One of the perks of top travel credit cards is that they give you plenty of ways to use your points. For its survey, Going asked its users how they redeem their rewards. Below, you’ll find the six ways people use their points with the percentage of respondents who chose each one. They could help you decide how to use your own travel points (and see one method you should definitely avoid).

1. Economy flights (58%)

Most people use travel cards so they can save on their usual travel costs or travel more often. Case in point, the most popular way to use travel points by a wide margin is on economy flights. The typical traveler isn’t draining their points on fancy business-class or first-class tickets. They just want to get to their destination at a lower cost.

Economy flights are a great way to do that. With many of the major airlines, economy flights start at 5,000 to 10,000 miles each way. The exact price depends on the flight, but you can often book round-trip domestic flights for 20,000 to 30,000 miles.

2. Hotels (11%)

Outside of flying, the other big travel expense is accommodations. So it makes sense that hotels are the second-most-popular way to use travel points. The best-case scenario is that you book your flight and hotel with travel rewards, which is as close as it gets to traveling for free with points.

The one downside with hotels is that you often need a large number of points to book a stay. That’s not an issue if you’re earning points using hotel credit cards.

But if you have a card with transferable points that you can use with multiple airlines and hotels, then a hotel may not be the right choice. For example, if you have a card that earns American Express points, you can often get more value transferring those points to airlines than hotels.

3. Premium economy flights (10%)

Premium economy is a nice middle ground between economy and business or first class. Seats are larger — on international flights, premium economy is often similar in size to domestic first class.

It costs more miles than economy, but isn’t nearly as expensive as business class. For example, with American Airlines, premium economy generally costs about twice as many miles as economy. Business class costs about three times as many miles as economy.

You won’t find premium economy seats on all routes. But when it’s available, it’s a good choice for added comfort at a reasonable cost.

4. Flight upgrades (7%)

As many frequent flyers know, it’s normally cheaper to upgrade a seat than to buy a ticket in premium economy or business class from the start. That’s true whether paying in cash or miles. There will need to be upgrade availability available. If so, upgrading can help you get a premium seat at a lower cost than usual.
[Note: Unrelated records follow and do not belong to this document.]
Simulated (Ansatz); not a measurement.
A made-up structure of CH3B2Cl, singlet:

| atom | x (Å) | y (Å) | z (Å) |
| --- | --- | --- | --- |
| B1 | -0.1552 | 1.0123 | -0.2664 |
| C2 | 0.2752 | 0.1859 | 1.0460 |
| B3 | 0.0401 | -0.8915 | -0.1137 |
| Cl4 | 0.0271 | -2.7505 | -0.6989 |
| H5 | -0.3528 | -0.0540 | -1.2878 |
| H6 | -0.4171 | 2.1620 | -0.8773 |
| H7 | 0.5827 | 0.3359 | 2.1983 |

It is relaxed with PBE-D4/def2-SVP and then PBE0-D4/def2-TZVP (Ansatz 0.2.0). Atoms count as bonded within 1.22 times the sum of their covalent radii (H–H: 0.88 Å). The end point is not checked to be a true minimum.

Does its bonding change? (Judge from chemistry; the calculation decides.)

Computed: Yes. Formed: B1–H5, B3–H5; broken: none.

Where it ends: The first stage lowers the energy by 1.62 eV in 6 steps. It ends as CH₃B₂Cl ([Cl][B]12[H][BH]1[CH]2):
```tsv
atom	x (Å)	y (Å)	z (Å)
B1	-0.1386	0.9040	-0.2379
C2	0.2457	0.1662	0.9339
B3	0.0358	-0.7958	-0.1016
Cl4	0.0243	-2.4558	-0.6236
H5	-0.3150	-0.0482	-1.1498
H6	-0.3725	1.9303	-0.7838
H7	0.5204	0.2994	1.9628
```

Note that most airlines don’t let you use miles to upgrade award tickets. So if you bought your ticket with miles, you probably won’t be able to pay for an upgrade with miles. But if you bought your ticket with cash, you can typically upgrade with miles (or cash, if you prefer).

5. Business-class flights (6%)

People often rave about booking expensive business-class flights with points. It turns out these redemptions aren’t that common, likely for two reasons:

  • Award availability in business class is much more limited. Since there are far more economy seats to fill, you’re more likely to find tickets you can book with points there.
  • Business-class tickets cost much more, even with miles. You could end up paying three times as many miles as you would for economy, or more. Business-class award tickets also have more expensive taxes and fees.

That’s not to say business class is a bad way to use your points. It’s much more comfortable, and the travel experience is more enjoyable. It’s just a matter of whether the advantages of business class are worth spending more miles.

6. Cash back (4%)

Cash back is the least popular way to use travel points, which is good news. Unless you need the money, it doesn’t make sense to redeem your travel points for cash back.

You normally get much less value this way. With some credit cards, points are worth half as much (or less) when redeemed for cash back. For example, 50,000 points could be worth $500 to $1,500 if you use them for air travel, compared to $300 as cash back. If you want to earn cash back, you’re better off using one of the many quality cash back cards.

The best way to use your travel points

Using travel points has a bit of a learning curve. And when you’ve spent time earning points, you probably also want to make the most of them.

Take a little time to see how you can use your points. You can find your redemption options in the rewards section of your credit card account. The Ascent also has helpful guides covering the major credit card rewards programs:

Once you know your options, use your points to book the travel you want. Economy flights, premium economy, business class, and hotel stays are all valid ways to use your points. What’s important is that your points help you save on your travel bookings.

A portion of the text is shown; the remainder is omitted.